Bad Random Life Tips.

Enter a bar and shout "Drinks are on me!"

Wait for the applause to die down and then follow up with "Only kidding, everyone!"

Your sense of humour has now won you a room full of friends.
 
Want to feel popular?

Join a cult and swear a suicide pact.

Now you have friends for life.
 
If you are ever in an awkward conversation, just whisper "I love you" under your breath, and make sure it is barely loud enough for your acquaintance to hear you. This will shift the conversation to a topic that is not as awkward.
 
Want to set up a fun adventure centre in Germany?
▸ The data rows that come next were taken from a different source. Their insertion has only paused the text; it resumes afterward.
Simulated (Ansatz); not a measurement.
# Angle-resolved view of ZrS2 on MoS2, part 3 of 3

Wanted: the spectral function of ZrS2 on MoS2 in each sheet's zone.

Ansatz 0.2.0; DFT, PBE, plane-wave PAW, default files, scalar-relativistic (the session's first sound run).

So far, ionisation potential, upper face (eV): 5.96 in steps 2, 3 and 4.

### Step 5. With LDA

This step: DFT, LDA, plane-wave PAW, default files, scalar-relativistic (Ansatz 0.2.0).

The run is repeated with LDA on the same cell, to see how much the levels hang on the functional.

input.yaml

Purchase an abandoned quarry and call it Mine Camp.

They'll love it.
 
If you put your finger in boiling water, its gonna hurt - it may even injure you! Put two fingers in and the heat is shared between them - much safer. Why am I still having to explain this to people?
 
If you are ever ghosted by a person you just slept with, give me their number, I’ll call them to just say we found your body, that they were the last person to see you alive and demand they come down to the station for questioning.
 
Run the shower on cold for 20 minutes so that you run out of cold water and your shower is hot.
 
To promote harmony in the home, be sure to let your wife know when the meal she has cooked sucks. That's all.
 
Don't listen to your partner's life stories and experiences.

They'll surely appreciate getting to tell you these tales over and over.
 
Carve at least fifty notches to your headboard regardless of your sexual experience.

Prospective sexual partners will now be so impressed by your prowess.
 
Fire exits are for where the fire is meant to exit the building in an emergency.

Enable this by ensuring all fire exit doors are open at all times.
 
To help develop herd immunity, only drink straight from the liquor bottles when you're at a bar or restaurant.
 
If you're spying for one country, become a spy for another. Double your pleasure, double your fun, double your pay!
 
Kill two birds with one stone.

You definitely will not be arrested for animal cruelty.
 
Ask for a payrise at work by showing both honesty and integrity.

Highlight the failings of every staff member, especially your boss, and how the place would collapse without you.
 
As a man, carry only one condom for random hookups.

When you cum during sex, be as subtle as possible, then say that the condom is torn and you don't have a replacement.

You now have an excuse to avoid continuing sex, they'll be too let down to expect you to use other means to get them off, and thus .. allowing you to escape all responsibility to be a sensitive lover or a decent human being.